Extending beyond native forms
Native Webflow forms follow a familiar cycle: someone submits a form, Webflow stores the submission, and your team follows up. That setup works well for many sites.
In other cases, forms connect to additional tools or use third-party setups, which changes where data lives and how follow-up happens.
Collecting and managing in Webflow
With native forms, Webflow acts as the central place for collecting, reviewing, and exporting submissions.

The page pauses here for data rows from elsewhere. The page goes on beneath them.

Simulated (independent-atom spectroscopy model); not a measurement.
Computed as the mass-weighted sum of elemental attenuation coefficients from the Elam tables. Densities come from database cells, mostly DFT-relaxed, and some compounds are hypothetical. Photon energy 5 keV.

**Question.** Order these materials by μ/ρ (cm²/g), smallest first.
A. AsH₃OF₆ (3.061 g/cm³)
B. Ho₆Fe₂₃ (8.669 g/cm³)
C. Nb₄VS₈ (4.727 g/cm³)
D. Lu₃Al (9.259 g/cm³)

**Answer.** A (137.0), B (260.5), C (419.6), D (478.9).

This approach is commonly used when:
- The same fields and layout work well for all visitors who interact with or submit the form
- Reviewing and exporting submissions from Webflow works well for your team
- You can provide the right feedback with Webflow’s built-in success and error states
- Notifications and spam handling support the team’s workflow
[IMG] Webflow canvas showing a native form on a page, followed by the same form’s submissions visible in Site settings.
Native forms are often a good solution for contact forms, simple lead forms, or feedback forms where the team checks submissions directly in Webflow.
Collecting in Webflow, then routing elsewhere
In some workflows, the form experience can remain unchanged, but submission data needs to be routed to, and processed or interpreted in other systems after it’s collected. Here, Webflow still collects the data, but other tools handle what happens next.
In this setup:
- A user submits a Webflow form
- Webflow stores the submission in Site settings
- Another tool receives that data and handles follow-up actions
GIF [A Form block’s settings in Webflow showing the option to ‘Send to’ a Webhook or Custom Action.]
For example, a lead form might be designed and collected in Webflow, then routed into a CRM like HubSpot or Salesforce for sales follow-up. A support form might send submissions into a ticketing system, or trigger automated responses using tools like Zapier or Make.
Webflow remains the source of truth for submissions, while other tools support downstream workflows.
Form and submissions outside of Webflow
Some form experiences place more emphasis on interaction, flow, or conditional behavior than on simple collection. You might set up a form where questions change based on earlier answers, the form spans multiple steps, or the experience guides someone through a longer process.
In this setup:
- The form is created and configured in an external tool
- The tool provides embed code or a script
- The embed is placed into the Webflow layout
- Submissions are sent directly to the external system

This approach often looks like using tools such as Typeform, Jotform, or HubSpot forms for multi-step experiences, surveys, or application flows. Webflow controls layout and placement, but the form itself, along with submission handling, validation, notifications, and storage, lives in the external platform.
Choosing a setup that fits your needs
Rather than thinking in terms of “native versus external,” it’s more useful to think about data flow and ownership.
A few practical questions help clarify the right setup:
- Where should submissions be stored and reviewed?
- Which system should trigger follow-up actions?
- Who owns maintenance as requirements change?
It’s common for a single site to use more than one setup. One form might collect and manage submissions entirely in Webflow, while another routes data elsewhere or uses an embedded experience.
Almost there
Extending beyond native forms isn’t about replacing one approach with another. It’s about choosing a setup that aligns with how your forms work and how your team handles submissions afterward.